Hardly a day goes by when I’m not asked one question or another about the working girls of downtown Lewiston.
You know the working girls. They stand on the corners along Pine and Ash, trying to look sexy in five layers of winter garb. They offer a sly glance as you drive by in the midwinter slush. Are you interested? Not interested? Are you a cop?
The people who write me have a variety of opinions about the working girls. Some are supportive — it’s the free market, after all, and the streetwalkers are just providing services that are in high demand.
Many despise the ladies, many pity them and many others are nothing but indifferent.
I got a letter in my mailbox last week that does absolutely nothing to add clarity to an already murky matter. It starts with a man of about 70 who, after the death of his wife, decided to take a walk on the wild side.
“He cashed in his life insurance,” the man’s daughter writes, “and said he wanted to have fun.”
Fun for a 70-year-old you might imagine would be golf or a cruise off the Alaskan coast. Fun for this fellow happens to be the shabby, exotic thrill of sex from strangers on the Lewiston streets.
“My elderly father has been with several girls and has spent thousands and thousands on these girls,” the daughter writes. “Over $15-20 thousand in less than a year.”
My initial reaction to this? Good for the randy coot, doing what he wants in his declining years. It’s his money, after all, and it’s not like he’s stepping out on the missus to get a little something on the side. This is a man who for seven decades did exactly what was expected of him.
“He was married for 41 years and my mom was his first girlfriend to my knowledge,” his daughter tells me. “He’s a good father, was a good supporter, and a real nice guy. It’s sad that he got so lonely to go to these types of girls.”
If you value liberty and freedom of choice, which I do, it’s hard to take a harsh stance on a lonely fellow paying for what makes him feel better.
But ah, prostitution is almost never so simple. Critics will invoke concepts like drug abuse, human trafficking and potential violence in the seedy underworld of the sex-for-money trade.
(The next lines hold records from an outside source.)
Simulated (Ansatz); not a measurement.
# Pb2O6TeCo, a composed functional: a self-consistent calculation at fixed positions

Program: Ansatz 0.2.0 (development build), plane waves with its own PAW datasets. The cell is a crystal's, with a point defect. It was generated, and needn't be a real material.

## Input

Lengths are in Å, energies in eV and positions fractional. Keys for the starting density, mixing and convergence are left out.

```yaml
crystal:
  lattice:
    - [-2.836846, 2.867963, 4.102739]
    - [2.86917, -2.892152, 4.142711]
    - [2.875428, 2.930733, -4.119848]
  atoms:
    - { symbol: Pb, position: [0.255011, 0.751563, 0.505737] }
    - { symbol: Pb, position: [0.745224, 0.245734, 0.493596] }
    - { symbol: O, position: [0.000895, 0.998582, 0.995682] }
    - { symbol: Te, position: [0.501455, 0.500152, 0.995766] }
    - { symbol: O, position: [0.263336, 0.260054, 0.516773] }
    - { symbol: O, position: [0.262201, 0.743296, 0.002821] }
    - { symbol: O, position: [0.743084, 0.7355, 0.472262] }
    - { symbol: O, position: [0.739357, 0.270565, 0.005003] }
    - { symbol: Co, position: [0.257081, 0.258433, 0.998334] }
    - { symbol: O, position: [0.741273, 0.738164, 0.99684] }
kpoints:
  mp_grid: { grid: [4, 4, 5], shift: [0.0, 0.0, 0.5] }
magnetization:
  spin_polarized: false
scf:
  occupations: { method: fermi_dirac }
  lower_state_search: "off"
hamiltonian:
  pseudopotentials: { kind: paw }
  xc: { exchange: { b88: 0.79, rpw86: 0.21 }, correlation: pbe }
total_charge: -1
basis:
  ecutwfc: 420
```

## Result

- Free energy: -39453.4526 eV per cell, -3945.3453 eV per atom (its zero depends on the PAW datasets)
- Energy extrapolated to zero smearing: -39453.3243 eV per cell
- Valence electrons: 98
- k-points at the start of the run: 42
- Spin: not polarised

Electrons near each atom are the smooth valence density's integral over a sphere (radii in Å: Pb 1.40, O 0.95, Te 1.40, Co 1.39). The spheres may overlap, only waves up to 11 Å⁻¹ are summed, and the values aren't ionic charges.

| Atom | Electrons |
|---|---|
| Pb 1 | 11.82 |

Maybe the old-timer knows the risks. Maybe he recognizes that life is short and getting shorter all the time, and what are a few risks compared to that? But it’s one thing to understand the consequences and another to suffer them directly.
“My father now has contracted genital herpes and there are no words to describe my feelings about this alone,” his daughter writes. “Who knows what he will get next.”
His family has yelled at him. Police have warned the man about his proclivities. His taste for the working girls goes on unabated and the tangled web gets more tangled still.
“Excuse this,” his daughter writes, “but he’s acting like a teenager who got laid for the first time. We had him checked for dementia and it was negative. The doctor says he has depression. He lied to the doctor saying he has had no contact with the girls. His STD test said otherwise. He also filed a false police report due to his credit credit company contacting him for suspicious activity. After the police investigated it showed he gave one of the working girls his card.”
The family would like to see police involved in a more effective crackdown on prostitution in downtown Lewiston. They’d like to see some arrests, even if one of those arrested is their own father.
This ain’t “Pretty Woman,” clearly. Chances are almost nil that this fellow is going to find true love out there in the dirty slush of Pine Street — not love without the ever-dangling price tag, anyway.
“We monitored his calls for a while and one particular girl would call him 40 times a day,” his daughter writes. “We reported this to adult protective services last year and there was nothing they could do. If he wants to give her money that’s his choice. We do control his money to a certain extent, but our hands are tied. We have told him: you know, if you stop giving her money she’ll stop calling you. He doesn’t believe it.”
So who’s right and who’s wrong here? Who in this sordid story should be punished for what both government and church have declared a sin?
I ask only to give you something to think about on your slushy ride to work. Something to consider as you ponder your own retirement years — and the matter of what you’ll do to fill those empty hours when they come for you.